Euan McColm Euan McColm

Scottish nationalists are deluding themselves

(Photo by RUSSELL CHEYNE/POOL/AFP via Getty Images)

Angus MacNeil’s attempt to hold the SNP to ransom on the matter of independence has played out both predictably and rather entertainingly. After the SNP MP was suspended for a week over an unseemly public spat with Chief Whip Brendan O’Hara, MacNeil announced he would not consider seeking readmission to SNP ranks until October. Once the party’s autumn conference has taken place, MacNeil said that he will then decide whether the party has, to his satisfaction, redoubled its efforts to achieve independence.
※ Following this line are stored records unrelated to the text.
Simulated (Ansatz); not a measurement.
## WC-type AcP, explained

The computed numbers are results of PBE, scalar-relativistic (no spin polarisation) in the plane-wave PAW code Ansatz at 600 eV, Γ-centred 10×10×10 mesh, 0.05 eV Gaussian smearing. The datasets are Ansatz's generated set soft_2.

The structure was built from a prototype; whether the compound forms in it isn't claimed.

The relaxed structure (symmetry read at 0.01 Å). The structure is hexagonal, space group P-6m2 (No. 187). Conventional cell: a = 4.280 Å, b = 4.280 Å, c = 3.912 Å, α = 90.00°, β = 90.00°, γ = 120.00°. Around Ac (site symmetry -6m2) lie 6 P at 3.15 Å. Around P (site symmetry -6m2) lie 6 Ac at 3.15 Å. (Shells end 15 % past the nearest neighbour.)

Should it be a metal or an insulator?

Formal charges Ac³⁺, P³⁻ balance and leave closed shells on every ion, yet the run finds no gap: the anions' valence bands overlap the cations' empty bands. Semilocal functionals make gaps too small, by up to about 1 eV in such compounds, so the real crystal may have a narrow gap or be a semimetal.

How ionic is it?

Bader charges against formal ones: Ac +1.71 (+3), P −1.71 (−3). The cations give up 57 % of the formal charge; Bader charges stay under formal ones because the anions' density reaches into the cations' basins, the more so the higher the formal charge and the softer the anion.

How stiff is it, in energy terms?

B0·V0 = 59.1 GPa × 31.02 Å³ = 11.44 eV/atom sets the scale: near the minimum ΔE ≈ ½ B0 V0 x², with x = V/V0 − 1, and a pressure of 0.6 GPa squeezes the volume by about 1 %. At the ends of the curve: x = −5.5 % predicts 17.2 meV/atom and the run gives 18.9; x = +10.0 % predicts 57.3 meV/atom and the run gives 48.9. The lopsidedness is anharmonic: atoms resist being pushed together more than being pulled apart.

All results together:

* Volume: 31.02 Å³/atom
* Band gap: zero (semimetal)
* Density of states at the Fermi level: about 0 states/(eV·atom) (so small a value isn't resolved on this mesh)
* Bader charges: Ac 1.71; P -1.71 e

MacNeil has taken a hostage. The only problem is that the hostage is himself — and party leader Humza Yousaf has no desire to pay the ransom. A vocal critic of the party’s leadership for years, MacNeil could send bits of himself in Jiffy bags to SNP HQ for weeks and Yousaf would remain unmoved. And anyway, his plan has already backfired. Instead of offering up assurances about the party’s dedication to the independence cause, the SNP revealed on Friday that the MP for Na h-Eileanan an Iar (the Western Isles) has been suspended from the party for refusing to rejoin the party’s Westminster group.

Salmond, the architect of the solid gradualist approach that took the SNP from the fringes of Scottish politics and into power now sings the song of the fundamentalist.